The earth has shifted from under the feet of those who thought real estate was a sureshot investment

As I'm writing this, comes the news that the government intends to prioritise the passage of the GST Bill and the Real Estate Bill during the coming winter session of parliament. It's laudable that the government realises that in terms of legislative priorities, the Real Estate Bill is second in importance only to GST. Hopefully, this is a recognition of the fact that the mess in the Indian real estate is a major problem in the lives of Indians, as well as the disaster zone that real estate development has become or businesses.

At the same time, Housing minister M Venkaiah Naidu said something interesting, that the government will soon unveil a policy to promote rental housing as a viable housing option. Naidu pointed to the obvious anomaly that despite a housing shortage of approximately 19 million units, there were around 11.09 million houses are vacant in urban areas.

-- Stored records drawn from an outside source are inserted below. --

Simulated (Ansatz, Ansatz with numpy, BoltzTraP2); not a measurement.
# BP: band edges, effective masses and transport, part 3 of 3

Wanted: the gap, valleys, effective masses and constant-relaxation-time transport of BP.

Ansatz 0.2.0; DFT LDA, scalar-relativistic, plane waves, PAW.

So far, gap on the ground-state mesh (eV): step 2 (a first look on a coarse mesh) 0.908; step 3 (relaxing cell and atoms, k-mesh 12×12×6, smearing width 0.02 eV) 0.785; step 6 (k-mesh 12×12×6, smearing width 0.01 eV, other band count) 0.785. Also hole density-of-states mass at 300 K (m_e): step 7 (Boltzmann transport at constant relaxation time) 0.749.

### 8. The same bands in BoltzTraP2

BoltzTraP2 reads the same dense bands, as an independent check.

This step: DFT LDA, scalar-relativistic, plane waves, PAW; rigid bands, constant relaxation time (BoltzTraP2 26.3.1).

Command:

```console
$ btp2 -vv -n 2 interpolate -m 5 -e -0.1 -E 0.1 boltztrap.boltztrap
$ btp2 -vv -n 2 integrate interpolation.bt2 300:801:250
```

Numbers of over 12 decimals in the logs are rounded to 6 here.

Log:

While the collapse in house sales (despite prices that are finally going down) is now well under way, there is the separate puzzle of a vast proportion of house owners preferring to keep their property vacant rather than rent it out. The impediments are many, but underlying it all is the low rental yield. As against, 5-7 per cent across the world, rent in India generally adds up to no more than 1-1.5 per cent per year of the value of a property. Moreover, this is not reflection of low rents but of overly high prices. After all, the rental market is a real high volume market with consumer choice and low friction, whereas the value of properties is not at all a trustworthy figure.

What this indicates is that those who have bought second or third houses (or more) for investments, should finally give up the fantasy of it being anything but a disastrous investment. Don't stay attached to discredited notions of how real estate always comes around; and don't stay mentally anchored to the buying price or some other notional price that your property is worth. Your money is losing value at 6-8 per cent per year, and if you're still paying EMIs, it's much worse. The real estate investment dream is over and the sooner investors accept it, the better it will be for them.